2

I'm not sure if this technique has a name.

I've recently learned that some people perform a two-step regression where, in the second step, they regress the residuals from the first step on some new variables. So, starting with a standard OLS:

$y = \beta_0 + \beta_1 x_1 + ... + \beta_m x_m + e$

We could now use the residuals $e$ as a dependent variable regressed on one or more new independent variables:

$e = \alpha_0 + \alpha_1 z_1 + ... + \alpha_n z_n + u$

I believe the goal here is to somehow control for $x$ in regressing on $z$, but I don't understand the benefit of this over a single regression of $y$ on $x$ and $z$ simultaneously.
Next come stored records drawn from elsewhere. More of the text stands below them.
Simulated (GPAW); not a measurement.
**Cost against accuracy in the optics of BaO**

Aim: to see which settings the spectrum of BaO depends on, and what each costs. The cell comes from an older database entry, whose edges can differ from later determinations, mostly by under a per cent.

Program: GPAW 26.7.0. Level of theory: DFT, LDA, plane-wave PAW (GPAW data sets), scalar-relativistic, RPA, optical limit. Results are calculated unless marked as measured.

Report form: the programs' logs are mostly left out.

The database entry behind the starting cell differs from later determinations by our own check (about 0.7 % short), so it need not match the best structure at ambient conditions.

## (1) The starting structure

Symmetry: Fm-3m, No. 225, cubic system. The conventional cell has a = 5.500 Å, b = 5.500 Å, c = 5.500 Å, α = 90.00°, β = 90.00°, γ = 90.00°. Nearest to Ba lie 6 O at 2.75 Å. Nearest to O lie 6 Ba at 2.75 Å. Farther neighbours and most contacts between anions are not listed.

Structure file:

When is this two-step procedure preferable to a single regression equation?

user268859
  • 21
  • 1
  • 2
    It is variously called "controlling," "matching," "leaving out," and various other things. See https://stats.stackexchange.com/a/46508/919 for one account. AFAIK, the benefits are primarily conceptual because good numerical procedures rely on various matrix decompositions (*e.g.* Cholesky) rather than this sequential approach. – whuber Dec 17 '19 at 15:34
  • 1
    AFAIK "residual regression" leads to biased estimates: https://besjournals.onlinelibrary.wiley.com/doi/full/10.1046/j.1365-2656.2002.00618.x – Carsten Dec 17 '19 at 16:33

0 Answers0